The list of celebs voicing their support for a ban of the shark fin trade continues to grow. January Jones, Leonardo DiCaprio and Ted Danson, Yao Ming and Richard Branson have all spoken out, among others.
Now, Ke$ha has tweeted asking her followers to help get Maryland’s shark fin ban passed. The singer wrote “Maryland Senate votes to ban the sale of shark fins! ANIMALS – Keep up the pressure to stop this cruel practice!!!” Shark finning is widely condemned by both conservationists and animal rights advocates for its cruelty and its unsustainable depletion of shark populations.
Ke$ha included a link to the Humane Society’s press release on the Maryland bill, which has now passed the Senate and gone onto the House of Delegates. The law would be the first of its kind on the East Coast of the United States – only Hawaii, Washington, Oregon and California currently have bans. New York is also considering a ban that would be a big step in the movement to end the shark fin trade, as New York is the largest importer of shark fins on the East Coast.
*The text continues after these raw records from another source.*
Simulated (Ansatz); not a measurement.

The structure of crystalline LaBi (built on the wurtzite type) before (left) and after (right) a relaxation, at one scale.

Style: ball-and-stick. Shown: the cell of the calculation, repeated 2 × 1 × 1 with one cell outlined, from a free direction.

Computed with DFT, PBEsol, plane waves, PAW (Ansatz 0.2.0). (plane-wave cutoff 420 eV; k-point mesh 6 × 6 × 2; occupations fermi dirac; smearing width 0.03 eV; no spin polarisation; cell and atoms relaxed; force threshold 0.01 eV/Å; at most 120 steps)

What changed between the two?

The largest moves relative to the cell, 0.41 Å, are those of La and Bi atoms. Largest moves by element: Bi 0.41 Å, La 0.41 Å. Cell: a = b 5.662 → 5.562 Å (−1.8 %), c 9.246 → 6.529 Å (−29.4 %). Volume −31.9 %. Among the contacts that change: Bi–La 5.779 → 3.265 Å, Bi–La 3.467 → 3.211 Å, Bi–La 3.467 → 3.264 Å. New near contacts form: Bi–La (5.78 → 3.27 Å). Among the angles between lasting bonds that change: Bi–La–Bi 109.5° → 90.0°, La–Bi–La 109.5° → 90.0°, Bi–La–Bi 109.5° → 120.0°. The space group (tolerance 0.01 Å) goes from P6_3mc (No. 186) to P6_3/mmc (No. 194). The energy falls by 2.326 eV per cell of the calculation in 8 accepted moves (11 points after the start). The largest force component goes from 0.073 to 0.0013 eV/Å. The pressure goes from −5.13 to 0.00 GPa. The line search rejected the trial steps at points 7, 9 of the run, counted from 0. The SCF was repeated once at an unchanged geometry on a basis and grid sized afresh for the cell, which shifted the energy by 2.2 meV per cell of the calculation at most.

Senator Brian Frosh, who introduced the bill, adds “Tens of millions of sharks are killed each year for their fins, causing many species to be threatened with extinction. Sharks are a critical predator species in the ocean and maintain the health of the ecosystem. ”
“With this vote, Maryland is one step closer to being the first East Coast state to join the international movement to protect sharks by shutting down the market for shark fins,” said Tami Santelli, The HSUS’ Maryland senior state director. “The unsustainable demand for shark fins has had a devastating impact on shark populations worldwide, and this bill makes clear that Maryland will no longer contribute to the cruelty. We encourage the House of Delegates to act quickly to pass this bill,” said the Humane Society’s Maryland senior state director, Tami Santelli.
The organization also points out that up to 73 million sharks are killed each year, and their fins supply the global trade of shark fins. Overfishing has caused some shark population to decline by up to 90% in just recent decades.